HiCAIN System Topology¶
1. Overview¶
The Cnuas Virtual AI HPC Infrastructure is a layered, 100% software-emulated data center stack. Five components cooperate at three planes:
| Plane | Component | Role |
|---|---|---|
| Host userspace daemons | hicain-vswitchd (HiSwitch) |
RoCE/IB fabric switch |
higpu-link-switchd (HiLink) |
GPU-to-GPU interconnect (NVSwitch-equivalent) | |
| QEMU device models | hicain_vnic |
Virtual RoCE-IB NIC PCIe device |
higpu |
Virtual GPU PCIe device | |
| Guest | Kernel modules + libhicain-rdmav34.so provider + libhicart.so runtime |
Verbs and runtime exposed to applications |
Two independent fabrics carry distinct kinds of traffic:
- The HiSwitch fabric carries every Ethernet frame including
RoCEv2 (UDP/4791) RDMA traffic. This is the data network and
is what
ibv_rc_pingpong/perftest/ NCCL's IB transport flow over. - The HiLink fabric is independent. It carries only HiGPU ↔ HiGPU peer traffic, the equivalent of NVIDIA NVLink. A VM with a HiGPU but no HiNIC can still do GPU-to-GPU; a VM with HiNIC but no HiGPU never touches HiLink.

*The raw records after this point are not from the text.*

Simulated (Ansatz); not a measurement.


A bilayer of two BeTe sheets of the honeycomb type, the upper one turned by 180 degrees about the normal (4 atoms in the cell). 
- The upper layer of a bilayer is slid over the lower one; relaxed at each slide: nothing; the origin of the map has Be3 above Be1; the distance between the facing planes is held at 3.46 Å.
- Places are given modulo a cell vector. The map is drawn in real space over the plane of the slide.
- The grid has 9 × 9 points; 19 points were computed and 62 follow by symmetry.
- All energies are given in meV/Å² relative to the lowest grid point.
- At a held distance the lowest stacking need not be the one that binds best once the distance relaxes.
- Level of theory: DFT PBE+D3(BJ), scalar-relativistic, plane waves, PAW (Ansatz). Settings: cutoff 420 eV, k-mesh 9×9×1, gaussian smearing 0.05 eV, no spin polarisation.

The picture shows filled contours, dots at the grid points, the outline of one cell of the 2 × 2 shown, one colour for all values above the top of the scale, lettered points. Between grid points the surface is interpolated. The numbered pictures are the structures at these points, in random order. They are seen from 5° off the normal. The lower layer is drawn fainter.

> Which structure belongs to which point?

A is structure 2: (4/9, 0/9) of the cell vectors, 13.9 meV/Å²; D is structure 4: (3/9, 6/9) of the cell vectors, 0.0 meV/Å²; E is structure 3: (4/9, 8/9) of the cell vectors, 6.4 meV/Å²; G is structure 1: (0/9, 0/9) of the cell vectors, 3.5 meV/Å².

A real VM typically has both
(-device hicain-vnic ... -device higpu ...) and therefore wires
into both daemons via separate UNIX-domain sockets.
2. Physical Rack Reference (OCP Open Rack v3)¶
HiCAIN's physical-equivalent model is the Open Compute Project Open Rack v3 (ORv3), the 2023+ revision used by every major hyperscaler for AI/HPC builds (Meta, Microsoft Azure Maia, Google's TPU pods, NVIDIA HGX/B200 reference designs). ORv3 is not just a deeper EIA-310 rack; it's a different rack with different mechanical, electrical, and serviceability properties:
| ORv3 property | Value | Why it matters for HiCAIN |
|---|---|---|
| Rack-unit height (OU) | 48 mm (vs 44.5 mm for 19″ U) | All our rack diagrams are sized in OU |
| Equipment bay width | 21″ (537 mm), 20 % wider than 19″ | Gives room for 8x GPU sleds + dual-NIC headers |
| Power | 48 V DC busbars at the rear, fed by a power shelf | Hot-pluggable PSUs; no per-server AC inlets |
| Servicing | Front-only; cables and connectors on the cold aisle | Switch + GPU + compute all share the cold-aisle service model |
| Modular zones | power / equipment / cable | Maps 1:1 to our TOR-row / blade-rows / cable-bay layout |
Why ORv3 and not ORv2? ORv2 (2014) targeted general-purpose cloud workloads; ORv3 (2023) is the rack the AI buildout was designed around, wider 21″ bays, denser busbars, and explicit support for top-of-rack accelerator-optimised switches like the ones HiSwitch + HiLink emulate. An ORv2-style 19″ rack would not fit the dual-fabric (RoCE TOR + GPU peer switch) header we ship one rack-unit apart in every HiCAIN rack.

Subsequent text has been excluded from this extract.